By Christine Kim and Kaori Kaneko

SEOUL/TOKYO (Reuters) - U.S. allies said on Wednesday that enforcing international sanctions on North Korea, and not mere dialogue, was the key to getting Pyongyang to give up its nuclear weapons.

U.S. President Donald Trump, in a speech on Tuesday to the United Nations General Assembly of world leaders, said he would "totally destroy" North Korea if threatened and mocked its leader Kim Jong Un as a "rocket man" for his repeated ballistic missile tests.

In Germany, Chancellor Angela Merkel said ensuring the effectiveness of U.N. sanctions on North Korea was "the right answer" and assailed Trump's warning of military action.

"I am against such threats," she told the Deutsche Welle broadcaster when asked about Trump's remarks. "We consider any form of military solution as totally inappropriate and we insist on a diplomatic solution."

North Korea's neighbours South Korea and Japan said the time for negotiating with Pyongyang was over and that the key now was for U.N. sanctions to have the desired effect.

The U.N. Security Council has unanimously imposed nine rounds of sanctions on North Korea since 2006, the latest this month over Pyongyang's sixth and most powerful nuclear test.

"Now is not the time for dialogue. Now is the time to apply pressure," Japanese Prime Minister Shinzo Abe, in New York for the General Assembly, told a gathering of investors at the New York Stock Exchange.

"We can't be satisfied that the U.N. has approved new sanctions against North Korea," Abe said. "What's crucial now is to put sanctions into effect without lapses and that requires close cooperation with China and Russia."

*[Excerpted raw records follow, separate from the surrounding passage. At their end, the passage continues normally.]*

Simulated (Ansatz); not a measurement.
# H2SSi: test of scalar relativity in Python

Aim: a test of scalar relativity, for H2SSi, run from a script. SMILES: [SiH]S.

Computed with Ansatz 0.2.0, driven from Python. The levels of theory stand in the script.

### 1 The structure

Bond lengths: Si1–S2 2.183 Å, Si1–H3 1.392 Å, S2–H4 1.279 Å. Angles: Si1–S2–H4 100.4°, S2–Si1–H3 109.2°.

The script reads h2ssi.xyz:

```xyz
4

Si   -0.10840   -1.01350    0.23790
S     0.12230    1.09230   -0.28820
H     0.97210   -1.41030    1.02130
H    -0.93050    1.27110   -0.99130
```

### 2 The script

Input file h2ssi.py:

Japan, which Pyongyang often threatens to destroy, has consistently pushed for pressure on North Korea. A few days after the U.N. stepped up sanctions on Sept. 11, North Korea fired a missile that flew over northern Japan and landed in the Pacific Ocean, according to Japanese and South Korean officials.


South Korea said Trump's speech showed a "firm and specific stance."

"It clearly showed how seriously the United States government views North Korea's nuclear programme as the president spent an unusual amount of time discussing the issue," the office of South Korean President Moon Jae-in said in a statement.

Trump's speech "reaffirmed that North Korea should be made to realize denuclearisation is the only way to the future through utmost sanctions and pressure", it added.

Moon came to power in May on a platform of more engagement with North Korea. Since Pyongyang's sixth and largest nuclear test on Sept. 3, however, Moon has said the time is not right for dialogue.

The United States has urged China, North Korea's main ally and trading partner, and Russia to do more to rein in Kim.

China's Foreign Ministry, asked to respond to Trump's comments, said U.N. resolutions made clear the Korean peninsula issue should be resolved through political and diplomatic means.

North Korea, which has conducted more than 80 missile tests under third-generation leader Kim, says it needs its weapons to protect itself from U.S. aggression. South Korea and the United States are technically still at war with North Korea after the 1950-53 Korean conflict ended with a truce, not a peace treaty.

U.S. Defence Secretary Jim Mattis told an Air Force event on Wednesday that the effort to deal with Pyongyang was still diplomatically-led even as he acknowledged the "sombre reality" that the Pentagon needed to have military options at the ready.

U.S. Ambassador to the U.N. Nikki Haley told CBS News the United States had lots of military options on North Korea that stop short of destroying the country.

"No one wants war, the president doesn't want war. We have tried to do this through dialogue, we have tried to do this through sanctions, we have tried every diplomatic measure that we possibly can. We're not giving up on diplomatic efforts," she said.

(Reporting by Christine Kim in SEOUL and Kaori Kaneko in TOKYO; Additional reporting by Steve Holland and Jeff Mason at the UNITED NATIONS, Phil Stewart and Susan Heavey in Washington, and Michael Martina and Philip Wen in BEIJING; Writing by Lincoln Feast and Chizu Nomiyama; Editing by Grant McCool and Howard Goller)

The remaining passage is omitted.